Experiments in this field of social sciences seek to understand what has really made a difference in people’s lives. There are remarkably interesting conclusions. This is the case of the project carried out in the second half of the 1980s, designed and implemented by Sally Grantham-McGregor, professor emeritus at University College London, and which subsidized the creation of the Reach Up Program(https://www.reachupandlearn.com/).

Working with children between 9 and 24 months of age in Kingston, Jamaica, the intervention called Jamaica Supplementation and Stimulation Study or Jamaica Study involved 213 participants divided into four groups, all made up of children with delayed physical development – which is usually correlated with malnutrition. One group received psychosocial stimulation and the other, supplementary nutrition. A third included children who were given both treatments. For the last, the control group, no intervention was offered. The Jamaican study also covered a comparison group, with children who did not suffer from developmental delay and lived in the same neighborhood as the group under treatment. The work on the first group (that of psychosocial stimulation) consisted of weekly visits by community health workers and a direct approach to their parents, who were encouraged and taught to interact with the child using a specific protocol designed to develop cognitive and psychosocial skills. Over two years, these professionals taught parenting skills.

Family in Kingston: Jamaican capital was the scene of a revealing study on the impact of
psychosocial stimuli in early childhood on low-income individuals.

Two decades later, economist Paul Gertler (University of California Berkeley) led a series of interviews with individuals who had participated in the project in the 1980s. In this reunion, it was found that children from families visited by community health workers in the past and subjected to psychosocial stimulation became adults with income gains about 25% higher than the average of the control group, which participated in the study without receiving any type of treatment – a gain that equated them to the comparison group of children without physical developmental delay at the time of the experiment.

In the same evaluation, those submitted to psychosocial stimulation in childhood showed better school performance and had less participation in violent crimes. The achievements obtained by these children were superior to those of the members of the group that had access only to supplementary nutrition. Discoveries like this are precious, especially when they serve as input to produce consistent public policies. They are scientific evidence and, therefore, less subject to errors than government actions based simply on common sense or only on the personal beliefs of the representatives.

In Brazil, the learning brought by the Jamaican program has inspired the creation of the Child Development Support Program – PADIN, developed in Ceará by the state government since 2014. The implementation had a rigorous planning process, which included a pilot project in extremely poor areas and randomization prior to the intervention, whose evaluation has been led by economist Flávio Cunha, from Texas Policy Lab.
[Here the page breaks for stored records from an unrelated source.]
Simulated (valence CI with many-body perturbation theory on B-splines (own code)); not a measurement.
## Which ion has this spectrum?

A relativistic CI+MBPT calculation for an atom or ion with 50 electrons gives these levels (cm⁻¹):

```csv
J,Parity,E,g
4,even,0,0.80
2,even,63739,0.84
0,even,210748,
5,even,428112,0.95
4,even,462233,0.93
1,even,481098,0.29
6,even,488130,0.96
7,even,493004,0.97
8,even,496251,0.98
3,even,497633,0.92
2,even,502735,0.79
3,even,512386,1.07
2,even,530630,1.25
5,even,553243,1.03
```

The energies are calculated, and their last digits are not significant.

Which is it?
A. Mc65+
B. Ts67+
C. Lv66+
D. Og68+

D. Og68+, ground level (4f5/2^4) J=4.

Notable among the most innovative studies in the field of social mobility, Moving to Opportunity (MTO) is a housing relocation program funded by the Department of Housing and Urban Development (HUD), an agency of the American federal government, in partnership with local governments. Through the granting of rental vouchers, preceded by intensive preparatory research and counseling of the enrolled, 4,600 families with children have moved their homes from areas of extreme precariousness to neighborhoods with more structure and economic conditions. MTO participating families were recruited between 1994 and 1998 in five cities: Baltimore, Boston, Chicago, Los Angeles, and New York.

Housing development in Los Angeles: one of the cities in the United States included in the Moving to Opportunity program.

In 2002, and afterwards, from 2008 to 2010, enrolled families underwent interviews to evaluate the program. The analyses, focused on the effects of MTO on adults and children, indicate a decrease in cases of racial segregation. In the universe of children who were under 13 when their families changed addresses, the effects are positive and palpable. According to a scientific article published in the American Economic Review by researchers Raj Chetty, Nathaniel Hendren and Lawrence F. Katz in 2015, children transferred to better neighborhoods had better school performance, higher income than their parents and live in better neighborhoods themselves when adults. Among the adults, the most recent interviews (covering a broader period of activity of the MTO) point to subtle advances in general health, with a decrease in the incidence of depression, morbid obesity, and diabetes. The influence of Moving to Opportunity proved to be practically nil in improving the economic livelihood of the adults participating in the project. A fact that certainly imposes inquiries into many cities in Brazil, overtaken by slums, as to which paths to follow.

Two successful experiences using CBT were the Becoming a Man (BAM) programs, implemented for the first time in Chicago, USA, and the After-School Clubs, in El Salvador. BAM showed results of between 28% and 35% in the reduction of criminal recidivism, from 45% to 50% in the reduction of violent crimes and an increase of 12% to 19% in high school graduation rates. In the case of the program implemented in El Salvador, the results point to a reduction in misconduct records of young people, a drop of 23% in school absenteeism and an increase in grades, effects driven by the changes observed in the most violent students at the beginning of the intervention.

The Summer Youth Employment Program (SYEP), implemented in Boston and New York, proved successful in increasing the probability of completing high school (6.1 percentage points), reducing dropout rates (2.6 percentage points) and decreasing chronic school absenteeism (27%), results correlated with: increased aspiration to go to college, gain in work habits and improvement in social skills. However, such programs do not appear to have an effect on employability.

Public social mobility policies involve education, and this fact can never be overstated. They can also take the path of psychosocial stimulation, adopted in Jamaica, or even the housing change offered in the American government’s Moving to Opportunity project. Or work on the non-cognitive skills of young people, such as Becoming a Man, After-School Clubs or Summer Jobs. There are other possible directions, but the focus is one and the same. “The inequality of human capital stems, in large part, from the inequality of investment in human capital”, as Flávio Cunha, professor of Economics at Rice University, summed up in a lecture at Fundação Getúlio Vargas. It is essential for development to ensure that individuals from lower income strata be given the chance to migrate to a different position in society – and that chance, in general, is denied by the absence or poor execution of public policies.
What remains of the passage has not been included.